The new President George W. Bush signs a letter to Pakistani president General Pervez Musharraf seeking more help from Islamabad in the CIA’s efforts to go after the Taliban and Osama bin Laden in Afghanistan. By Bush’s inaugural, the CIA has multiple covert actions underway to spy on, capture, or kill bin Laden. To be successful, the Agency thought, it needed more cooperation from Pakistan, both as a staging base for operations and a source of intelligence.
National security advisor Condoleezza Rice is particularly keen on build a “regional” strategy that includes Pakistan in dealing with the Taliban and al Qaeda, and generally skeptical of the existing covert actions. Articulations of her regional strategy meander through the NSC and the interagency process throughout the spring and summer of 2001, a more comprehensive program to be sure in isolating the Taliban and pressuring bin Laden but lacking any urgency. The strategy document is literally circulating in final draft when the 9/11 attacks came.

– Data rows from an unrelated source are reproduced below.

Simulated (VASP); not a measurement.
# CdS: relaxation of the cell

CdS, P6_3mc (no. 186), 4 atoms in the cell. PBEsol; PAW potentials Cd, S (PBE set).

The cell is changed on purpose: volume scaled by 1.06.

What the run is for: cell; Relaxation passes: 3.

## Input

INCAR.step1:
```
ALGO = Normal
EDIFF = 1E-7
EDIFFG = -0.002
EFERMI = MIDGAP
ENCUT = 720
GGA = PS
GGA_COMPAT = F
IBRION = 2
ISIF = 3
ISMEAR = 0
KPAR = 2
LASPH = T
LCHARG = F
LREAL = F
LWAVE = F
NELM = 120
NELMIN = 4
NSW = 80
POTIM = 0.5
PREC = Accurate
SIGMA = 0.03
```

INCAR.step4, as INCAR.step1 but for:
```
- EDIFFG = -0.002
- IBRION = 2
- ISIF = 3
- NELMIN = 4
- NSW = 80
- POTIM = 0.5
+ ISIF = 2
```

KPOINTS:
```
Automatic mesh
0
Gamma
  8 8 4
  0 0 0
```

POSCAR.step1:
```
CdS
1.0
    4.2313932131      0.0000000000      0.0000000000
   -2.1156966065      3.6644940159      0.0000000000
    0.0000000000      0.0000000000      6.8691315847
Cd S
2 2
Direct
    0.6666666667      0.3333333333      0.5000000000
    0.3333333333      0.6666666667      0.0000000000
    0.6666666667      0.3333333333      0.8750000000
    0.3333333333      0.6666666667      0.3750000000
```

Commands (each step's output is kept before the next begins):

There is an assassination attempt on Osama bin Laden, while he is living in Khartoum, Sudan. Bin Laden believes it is Egyptian intelligence; the CIA believes it is the Saudis. (Looming Tower, p. 192) Though U.S. intelligence is barely registering bin Laden’s importance, both Egypt and Saudi Arabia had taken notice of Bin Laden’s post Afghanistan life in Sudan, the scale of his enterprises, and the growing reach of al Qaeda.
By this time, bin Laden is also cooperating with Ayman Zawahiri and in contact with other Egyptian jihadis. At the end of December, a terrorist attack, claimed by Zawahiri’s group, attacked a tourist bus in old Cairo, injuring eight Austrians and eight Egyptians. A few days after the assassination attempt, terrorists in Egypt attack a bus carrying Romanian tourists and then a Nile cruise boat. There are a half dozen attacks on tourists in Egypt in February. Bin Laden had also been involved in a debate with the Egyptian jihadists in al Qaeda who wanted to attack the U.S. embassy in Saudi Arabia. Bin Laden objected, not wanting to provoke a more forceful crackdown on dissidents in the country.
It is most likely that the Saudis conducted (or sponsored) the attempt on bin Laden’s life. It would be the beginning of the end for his sojourn in Sudan. In March or April, King Fahd revoked bin Laden’s citizenship as punishment for his “irresponsible behavior that contradicts the interests of Saudi Arabia and harms sisterly countries.” (Intelligence Matters, p. 30) Egypt had complained to the Saudis and the Sudanese government, and both Algeria and Yemen complained to the the Saudis to put a stop to bin Laden and his support for insurgencies in their countries.

Khalid al-Mihdhar and Nawaf al-Hazmi travel to San Diego from Los Angeles. Though Omar Bayoumi is assumed to drive them, the 9/11 Commission reports (p. 218) states that the two were driven by Mohdar Abdullah, a Yemeni university student in his early 20s.
The two sign a four-month lease at Parkwood Apartments (Apartment #150) on 6401 Mount Ada Road, the same apartment complex where Bayoumi lives. Bayoumi held them to fill out the lease application and reportedly pays the deposit and the first month’s rent, also co-signing the lease, because the two had not opened a bank account and the manager would not take cash. (Mihdhar later opens a Bank of America account in San Diego with $9,900.)
Shortly after moving in, Bayoumi throws a party for the two to introduce the two to the Arab community in San Diego.
Khalid Sheikh Mohammed later tells U.S. intelligence that it was his idea that the two should reside in San Diego, far from the region where the operation would take place, and also a community with a significant Saudi Muslim population. He tells the two to enroll in an English language course and then, once their English is satisfactory, to enroll in a flight school. He says that he was worried that Hazmi’s English (and aptitude) was so weak that he would not be able to train as a pilot. But Osama bin Laden had personally selected the two (who would both go on to be “muscle men” on the flight that attacked the Pentagon.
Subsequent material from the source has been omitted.